Theatre

Funny Girl

The Playhouse, Edinburgh

Neil Cooper

five stars

THERE is something infinitely special about Michael Mayer's touring revival of his smash hit 2015 production of composer Jule Styne and lyricist Bob Merrill's myth-making 1964 musical. This is the case from the moment Sheridan Smith steps unassumingly from the shadows as 1920s Broadway sensation Fanny Brice. When Smith sits down at Fanny's dressing room mirror and utters the show's immortal “Hello gorgeous” greeting to herself, it is as if both women are switching themselves on to the spotlight.

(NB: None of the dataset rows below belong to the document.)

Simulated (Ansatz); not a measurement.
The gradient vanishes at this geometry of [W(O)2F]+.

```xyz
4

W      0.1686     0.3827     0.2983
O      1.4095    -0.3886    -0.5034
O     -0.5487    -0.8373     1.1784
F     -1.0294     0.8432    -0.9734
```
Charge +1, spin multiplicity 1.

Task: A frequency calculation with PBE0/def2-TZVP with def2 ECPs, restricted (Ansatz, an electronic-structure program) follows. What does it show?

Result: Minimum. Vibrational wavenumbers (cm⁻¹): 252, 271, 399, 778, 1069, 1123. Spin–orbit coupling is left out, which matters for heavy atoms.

It is this utter possession of her character that makes Smith's portrayal of Fanny so captivating. As she rewinds to her early days as a gawky New York bundle of adolescent energy, every facial gurn and every clumsy spin is alive to the possibility of success. Smith's entire body conveys Fanny's self-effacing and sometimes needy vibrancy in a way that can't help but draw people to her. It doesn't matter that her doomed romance with Darius Campbell's matinee idol-styled Nick Arnstein becomes the stuff of high-end soap operas involving shady deals in gambling dens. With Isobel Lennart's book revised by Harvey Fierstein, this is eminently watchable, even through its longueurs.

Much of this watchability is down to Smith, who manages to be both vulnerable and vivacious, and appear fearless and fragile, all in the capricious skip of a low-attention-span heart-beat. Every line is delivered with a physical tic or a roll of the eye that makes for comic perfection. Fanny and Nick's first act stumblebum courtship astride a chaise longue is a particular hoot. It is when Smith is onstage alone, however, that we see both her and her character fully take flight in an irresistible tale of showbiz survival.